1800's Texas Stone House
The original 1800's Texas Stone House was restored in the fall of 2014, funded by the Conservancy. The house was constructed out of dressed limestone and three of those limestone walls remain. Owned by Max and Minnie Voelcker, the 330-acre landscape was home to a working dairy farm for decades. The Texas Stone House was already there when Max’s father, Louis Voelcker, purchased the land in 1917. It is believed that Max lived in the stone house until he married Minnie in 1925 and built her the white bungalow style house at the front of the Homestead property.

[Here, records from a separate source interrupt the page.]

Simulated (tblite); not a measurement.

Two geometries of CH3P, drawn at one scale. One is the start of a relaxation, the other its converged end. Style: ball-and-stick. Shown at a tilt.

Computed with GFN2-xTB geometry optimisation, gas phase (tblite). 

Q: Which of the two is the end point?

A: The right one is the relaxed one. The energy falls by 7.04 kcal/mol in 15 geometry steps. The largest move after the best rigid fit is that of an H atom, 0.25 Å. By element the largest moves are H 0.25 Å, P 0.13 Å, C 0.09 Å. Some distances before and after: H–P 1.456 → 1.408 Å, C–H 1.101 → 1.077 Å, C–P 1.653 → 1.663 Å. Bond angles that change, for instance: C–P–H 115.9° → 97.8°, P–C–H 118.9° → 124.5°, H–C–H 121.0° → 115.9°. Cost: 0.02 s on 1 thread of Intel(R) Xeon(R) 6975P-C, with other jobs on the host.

Both Max and Minnie were born on the countryside dotted with dairy farms in an area known as Buttermilk Hill. The Voelcker Farm, which is now a part of Phil Hardberger Park, was the last whole parcel of farmland left in San Antonio. With determination, the couple vigilantly held onto their land even as the pressures of urban encroachment through highways and developments increased. Max and Minnie lived on this German farmstead until their deaths in 1980 and 2000, respectively.
Circa late 1800’s
About three-quarters of the structure's original limestone walls remain.
Constructed of dressed limestone laid up in a coursed rubble pattern. Interior roofs feature tall ceilings with a painted beadboard covering and plastered walls.
Flooring is wide tongue-and-groove pine boards.
Gable ends of the building are constructed in stone and there is a central stone chimney.